We are now in a poor Condition of Defence, our Lieutenant being unfit for Service, and likely to be so for a long Time, and we have but few Guns, our Blankets all lost, our Ammunition spent, and upwards of twenty of our Number supposed to be killed, and several wounded. We are at a small Garrison, about eleven Miles from Bethlehem, and here design to wait for further Orders. There were several more Houses burnt on this Side the Mountain that same Day, and some People killed and wounded.

[Note numbering follows the Franklin Papers source.]

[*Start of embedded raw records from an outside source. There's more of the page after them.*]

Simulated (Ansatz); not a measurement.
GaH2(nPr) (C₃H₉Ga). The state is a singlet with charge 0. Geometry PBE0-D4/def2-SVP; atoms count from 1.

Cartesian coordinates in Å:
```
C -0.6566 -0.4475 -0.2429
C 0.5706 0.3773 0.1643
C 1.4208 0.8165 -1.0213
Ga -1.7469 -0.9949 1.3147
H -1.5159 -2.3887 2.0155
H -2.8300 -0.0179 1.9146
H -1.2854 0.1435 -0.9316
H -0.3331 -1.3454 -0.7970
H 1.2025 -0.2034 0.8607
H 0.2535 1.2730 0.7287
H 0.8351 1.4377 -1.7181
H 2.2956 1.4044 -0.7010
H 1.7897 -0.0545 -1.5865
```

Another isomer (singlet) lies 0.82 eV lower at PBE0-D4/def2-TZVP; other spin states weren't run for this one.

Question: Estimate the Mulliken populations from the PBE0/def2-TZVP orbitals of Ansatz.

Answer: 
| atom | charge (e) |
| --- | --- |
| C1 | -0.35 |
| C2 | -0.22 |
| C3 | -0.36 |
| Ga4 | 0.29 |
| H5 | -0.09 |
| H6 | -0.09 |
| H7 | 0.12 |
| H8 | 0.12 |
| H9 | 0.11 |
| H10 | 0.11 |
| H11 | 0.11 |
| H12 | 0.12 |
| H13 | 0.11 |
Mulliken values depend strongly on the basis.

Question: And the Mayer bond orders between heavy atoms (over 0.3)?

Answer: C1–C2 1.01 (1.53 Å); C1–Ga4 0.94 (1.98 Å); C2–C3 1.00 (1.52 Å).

3The Pa. Gaz. heading for this letter was “Extract of a Letter from Captain William Hayes, dated at Allen’s-Town, January 3, and addressed to His Honour the Governor, and the Commissioners.” This letter, or a copy of it, probably was among the papers Morris sent to the Council in Philadelphia on the 5th. Pa. Col. Recs., VI, 771–2. For William Hays, see below, p. 344.

4James Hamilton, BF, and Joseph Fox had been in Bethlehem on this date. Presumably, then, Hays and his company had acted upon orders from them in moving to Gnadenhütten, and this letter is in essence a report to them.

5On Lieut. Samuel (?) Brown, see below, p. 350, where is also another account of this engagement.